Gab, social media site that helped radicalize Tree of Life shooter, is on its last legs, according to AG | News | Pittsburgh | Pittsburgh City Paper

Gab, social media site that helped radicalize Tree of Life shooter, is on its last legs, according to AG

After the Tree of Life mass shooting last year, the Pittsburgh Post-Gazette reported on the extensive social media use of the alleged shooter Robert Bowers, and the extreme anti-Semitic, anti-immigrant rhetoric he spread.

The vast majority of Bowers' posts were done on a social media site called Gab, which is based in Lackawanna County, Pa., and is popular among white nationalists, the alt-right, and white supremacists. Hours before the shooting, Bowers shared a post on Gab claiming that a pro-refugee Jewish group “likes to bring invaders in that kill our people.”

Following this reporting, which was part of the P-G’s Pulitzer Prize-winning coverage of the Tree of Life shooting, Pennsylvania Attorney General Josh Shapiro (D-Montgomery) opened an investigation into Gab.


It was reported yesterday in the P-G that probe has been dropped, according to Shapiro's office, because the website "had exhausted its already-raised money, and was no longer going to be serviced by the payment processors, cutting off all public funding to support the business."

Additionally, AG spokesperson Jacklin Rhoads told the P-G that Gab's site "was barely operational for new users because of increased malware and the app bans by major tech companies."

Shortley after the Tree of Life shooting, Gab’s GoDaddy domain was removed and it was taken off the internet temporarily. The website was put back up by Seattle-based Epik.com, but several major vendors had abandoned Gab in the interim. According to the P-G, Gab is still up and functional, though it is balky.

The social media platform has been struggling to sell off securities in order to raise money, according to FEC filings. Gab didn’t respond to a request for comment on the site’s finances made by the P-G.


The internet, especially websites friendly to alt-right ideologies, has become a powerful tool in spreading right-wing extremism, Heidi Beirich of the Southern Poverty Law Center told City Paper in 2018.

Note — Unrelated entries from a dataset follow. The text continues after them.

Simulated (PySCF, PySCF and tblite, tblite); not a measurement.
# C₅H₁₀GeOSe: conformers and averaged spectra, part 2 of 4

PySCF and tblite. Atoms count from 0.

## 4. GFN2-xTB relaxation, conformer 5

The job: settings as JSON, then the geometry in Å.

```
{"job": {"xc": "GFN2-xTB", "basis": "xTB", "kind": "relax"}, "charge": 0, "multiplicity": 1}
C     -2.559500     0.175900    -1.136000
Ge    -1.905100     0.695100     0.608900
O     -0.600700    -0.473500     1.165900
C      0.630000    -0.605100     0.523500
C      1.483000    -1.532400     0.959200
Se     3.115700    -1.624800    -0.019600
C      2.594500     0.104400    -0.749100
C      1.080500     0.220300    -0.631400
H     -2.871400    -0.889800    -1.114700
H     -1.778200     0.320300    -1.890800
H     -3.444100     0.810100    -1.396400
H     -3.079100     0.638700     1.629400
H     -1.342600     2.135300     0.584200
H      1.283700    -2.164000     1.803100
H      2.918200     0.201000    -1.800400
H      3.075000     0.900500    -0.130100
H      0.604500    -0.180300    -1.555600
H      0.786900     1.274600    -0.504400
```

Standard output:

According to the SPLC, out of 15 alt-right-related fatal episodes occurring in the U.S. between 2014 and November 2018, a dozen were carried out in 2017 and 2018. Another mass shooting that occurred this year in El Paso, Texas, was apparently motivated by white nationalism.

“People go down a rabbit hole of hate,” said Beirich. “Without the web, this just couldn’t happen. Even if you went to the library and read and enjoyed [Adolf Hitler’s] Mein Kampf, that is not the same as the echo chamber that exists online.”